At the heart of the latest federal indictment of former President Donald Trump is a scheme to use "fake electors" to overturn the 2020 presidential election. The strategy attempted to find a way to undermine the Electoral College after state officials refused to change the election results.
Here's a look at what happened:
The process of electing the president
After someone votes for president, that vote gets counted in a statewide tally. But legally speaking, the Electoral College decides who is elected president.
Before each general election, the political parties from each state choose their own slate of potential Electoral College electors. After the votes are in, each state prepares “certificates of ascertainment,” authenticated with the governor’s signature.
In mid-December, the Electoral College formally meets across the country to vote. Congress later gathers on Jan. 6 to tally the votes from the Electoral College and certify the results.
While some states require electors to vote for the candidate chosen by their state’s popular vote, the Constitution does not require it — and this is where the opportunity for mischief creeps in.

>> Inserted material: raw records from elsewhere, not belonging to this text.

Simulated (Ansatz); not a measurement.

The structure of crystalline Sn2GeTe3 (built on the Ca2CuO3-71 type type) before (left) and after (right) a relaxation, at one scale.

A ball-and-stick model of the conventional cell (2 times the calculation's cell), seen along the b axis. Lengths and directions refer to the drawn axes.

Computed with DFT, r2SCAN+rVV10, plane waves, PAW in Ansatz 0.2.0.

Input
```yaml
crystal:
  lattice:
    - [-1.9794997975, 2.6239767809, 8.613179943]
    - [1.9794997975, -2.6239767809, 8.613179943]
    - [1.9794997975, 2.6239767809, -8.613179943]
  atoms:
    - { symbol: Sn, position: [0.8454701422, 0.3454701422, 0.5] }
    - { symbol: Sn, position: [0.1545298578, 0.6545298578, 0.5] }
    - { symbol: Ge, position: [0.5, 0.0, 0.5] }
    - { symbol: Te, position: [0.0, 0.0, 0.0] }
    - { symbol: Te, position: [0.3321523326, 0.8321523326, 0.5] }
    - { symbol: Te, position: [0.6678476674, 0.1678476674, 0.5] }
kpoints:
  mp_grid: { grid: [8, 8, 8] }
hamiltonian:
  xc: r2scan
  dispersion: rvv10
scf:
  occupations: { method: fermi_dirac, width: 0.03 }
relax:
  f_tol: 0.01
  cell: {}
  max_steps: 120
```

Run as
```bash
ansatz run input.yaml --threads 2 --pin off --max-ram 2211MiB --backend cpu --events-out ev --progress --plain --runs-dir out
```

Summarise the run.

The Trump team’s alleged scheme
After numerous legal challenges were flatly rejected by federal and state judges in several battleground states, Trump and his allies began actively pushing Republican state officials to reverse the election results.
Specifically, prosecutors outlined in the indictment how they a) asked governors and secretaries of state to not certify the popular vote results, and b) pointed to nonexistent voter fraud to encourage state legislatures to set aside the popular vote and choose a fresh slate of pro-Trump electors.
According to the indictment, the plan was outlined in a series of memos that "evolved over time from a legal strategy to preserve the Defendant's right to a corrupt plan to subvert the federal government function by stopping Biden electors' votes from being counted and certified."
The Trump team helped prepare fake certificates in seven states that Trump lost: Arizona, Georgia, Michigan, Nevada, New Mexico, Pennsylvania and Wisconsin. In many cases, these certificates falsely stated that the electors were their state’s “duly elected and qualified” electors. Those phony certificates were then submitted to the National Archives and Congress. A watchdog group published some of the fake certificates.
The certificates signed in Pennsylvania and New Mexico include a potentially important caveat, however, saying that the certificates were submitted in case the alternate electors were later recognized as duly elected (i.e., if Trump was eventually deemed the winner of the election in those states).
In any event, these seven states all went ahead and certified Biden’s electoral college victory on Dec. 14. Yet groups of pro-Trump Republicans, declaring themselves the rightful electors, gathered as well.
What was the point of this scheme?
The evidence suggests that many in Trump’s inner circle understood that the fake electors scheme wouldn’t keep him in the White House, but the goal was to create the illusion of a contested election.
Once the GOP-led state legislatures didn’t go along with the plan, the idea was to, at minimum, give Vice President Mike Pence the pretext to either block Congress from recognizing Biden’s win or delay the vote count when he performed his ceremonial role on Jan. 6. Obviously, Pence didn’t go along with that plan.
There is evidence to suggest that some believed the Trump team could cast enough doubt and then take the case to the Supreme Court, where they apparently hoped the justices would issue a favorable ruling.
What, if anything, about this plot would be unlawful (as opposed to merely destined to fail)?
Prosecutors largely charged Trump with the crimes as referred to in the target letter his attorneys received last month. Federal statute 18 USC § 241 is a Civil War-era statute that makes it unlawful for two or more people to “conspire to injury, oppress, threaten, or intimidate any person” in the free exercise of their constitutional rights.
Courts have repeatedly found the statute applies in the voting rights context, specifically in the right to have one’s vote properly counted. Examples of past conspiracies have included stuffing ballot boxes, destroying ballots or changing votes at voting machines. The law does not require the conspiracy to be successful.
In this case, the theory is that Trump and others participated in a scheme to send phony certificates from pro-Trump electors to the National Archives and Congress, with the aim of thwarting the will of the voters in those seven battleground states who had voted for Biden.
18 USC 1512 § (c)(2), which involves obstructing an official proceeding, is also charged. The official proceeding in this case would be the vote certification in Congress on Jan 6. The prosecutor’s argument would be that by submitting phony electoral certificates to the National Archives, Trump and his allies attempted to obstruct that normal certification process. This is a statute that has been charged frequently in other Jan. 6 cases, and has been upheld by the D.C.’s highest federal appeals court (where we believe the charges would happen).
18 USC § 371 is the other statute primarily at issue. That’s about conspiring to defraud the U.S. government. Again, the theory would be that Trump and others conspired to obstruct "the lawful federal government function" of collecting, counting and certifying the election results.